Any Prospectus Supplement relating to any Units the Corporation offers will describe the terms of the Units and include specific terms relating to their offering. All such terms will comply with the requirements of the TSXV and the NYSE American relating to Units. This description will include, where applicable:
- the designation and aggregate number of Units being offered;
- the price at which the Units will be offered;
- the designation and terms of the Units and the applicable Securities included in the Units;
- the description of the terms of any agreement governing the Units;
- any provision for the issuance, payment, settlement, transfer or exchange of the Units;
- the date, if any, on and after which the Units may be transferable separately;
- whether we have applied to list the Units on a securities exchange;
- material United States and Canadian federal tax consequences of owning the Units;
- how, for federal income tax purposes, the purchase price paid for the Units is to be allocated among the component Securities; and
- any other material terms or conditions of the Units.
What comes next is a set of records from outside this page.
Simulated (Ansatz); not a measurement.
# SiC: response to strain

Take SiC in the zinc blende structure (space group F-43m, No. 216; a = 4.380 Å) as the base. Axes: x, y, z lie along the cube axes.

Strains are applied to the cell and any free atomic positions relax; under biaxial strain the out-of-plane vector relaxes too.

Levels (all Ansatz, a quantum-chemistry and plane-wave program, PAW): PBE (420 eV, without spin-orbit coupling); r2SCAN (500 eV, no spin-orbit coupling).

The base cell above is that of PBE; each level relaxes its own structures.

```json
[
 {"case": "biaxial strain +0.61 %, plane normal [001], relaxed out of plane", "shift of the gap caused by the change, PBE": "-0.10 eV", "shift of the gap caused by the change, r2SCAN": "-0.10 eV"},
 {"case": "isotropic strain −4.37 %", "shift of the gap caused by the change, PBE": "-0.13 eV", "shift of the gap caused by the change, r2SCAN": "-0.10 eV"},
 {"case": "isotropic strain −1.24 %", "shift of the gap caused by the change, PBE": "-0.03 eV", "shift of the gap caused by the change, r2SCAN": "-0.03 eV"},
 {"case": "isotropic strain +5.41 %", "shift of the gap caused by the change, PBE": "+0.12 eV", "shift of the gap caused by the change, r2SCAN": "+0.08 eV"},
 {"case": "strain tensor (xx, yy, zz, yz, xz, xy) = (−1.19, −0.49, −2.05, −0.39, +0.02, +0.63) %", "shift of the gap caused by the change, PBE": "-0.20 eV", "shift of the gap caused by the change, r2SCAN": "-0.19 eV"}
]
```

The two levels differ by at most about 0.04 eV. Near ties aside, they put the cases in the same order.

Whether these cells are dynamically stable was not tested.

The foregoing summary of certain of the principal provisions of the Securities is a summary of anticipated terms and conditions only and is qualified in its entirety by the description in the applicable Prospectus Supplement under which any Securities are being offered.
CERTAIN CANADIAN AND UNITED STATES FEDERAL INCOME TAX CONSIDERATIONS
The applicable Prospectus Supplement will include a general summary of certain Canadian federal income tax consequences which may be applicable to a purchaser of Securities hereunder. The applicable Prospectus Supplement may also describe certain United States federal income tax consequences which may be applicable to a purchaser of Securities hereunder by an initial investor who is a United States person (within the meaning of the United States Internal Revenue Code of 1986, as amended). Investors should read the tax discussion in any Prospectus Supplement with respect to a particular offering and consult their own tax advisors with respect to their own particular circumstances.
PRIOR SALES
Information in respect of Common Shares that we issued within the previous 12-month period, and in respect of securities that are convertible or exchangeable into Common Shares, will be provided as required in a Prospectus Supplement with respect to the issuance of Securities pursuant to such Prospectus Supplement.
TRADING PRICE AND VOLUME
The Common Shares are listed and posted for trading on the TSXV under the symbol "ITR" and on the NYSE American under the symbol "ITRG". Certain warrants exercisable to acquire Common Shares trade on the TSXV under the symbol "MPM.WT". Information in respect of trading price and volume of the Common Shares during the previous 12-month period will be provided as required in a Prospectus Supplement with respect to the issuance of Securities pursuant to such Prospectus Supplement.
LEGAL MATTERS
Unless otherwise specified in the Prospectus Supplement relating to a specific offering of Securities, certain legal matters in connection with the offering of Securities will be passed upon on behalf of the Corporation by Cassels Brock & Blackwell LLP, with respect to Canadian legal matters, and by Dorsey & Whitney LLP, with respect to United States legal matters. As of the date of this Prospectus, partners and associates of Cassels Brock & Blackwell LLP as a group, own, directly or indirectly, in the aggregate, less than 1% or no securities of the Corporation.
INTEREST OF EXPERTS
Information relating to the DeLamar Project and the Nevada North Project in this Prospectus and the documents incorporated by reference herein and therein has been derived from reports, statements, or opinions prepared or certified by Thomas L. Dyer, P.E., Michael M. Gustin, C.P.G., Jay Nopola, P.E., Jack McPartland, Qualified Professional Member MMSA, Matthew Sletten, P.E., Benjamin Bermudez, P.E., John D. Welsh, P.E., John F. Gardner, P.E., Michael Botz, P.E., William J. Lewis, P.Geo., Richard Gowans, P.Eng., Christopher Jacobs, CEng, MIMMM, Andrew Hanson, P.E., Deepak Malhotra, Ph.D. and Ralston Pedersen, P.E., and this information has been included in reliance on such persons' expertise. Each of Thomas L. Dyer, P.E., Michael M. Gustin, C.P.G., Jay Nopola, P.E., Jack McPartland, Qualified Professional Member MMSA, Matthew Sletten, P.E., Benjamin Bermudez, P.E., John D. Welsh, P.E., John F. Gardner, P.E., Michael Botz, P.E., William J. Lewis, P.Geo., Richard Gowans, P.Eng., Christopher Jacobs, CEng, MIMMM, Andrew Hanson, P.E., Deepak Malhotra, Ph.D. and Ralston Pedersen, P.E. is a qualified person as such term is defined in NI 43-101.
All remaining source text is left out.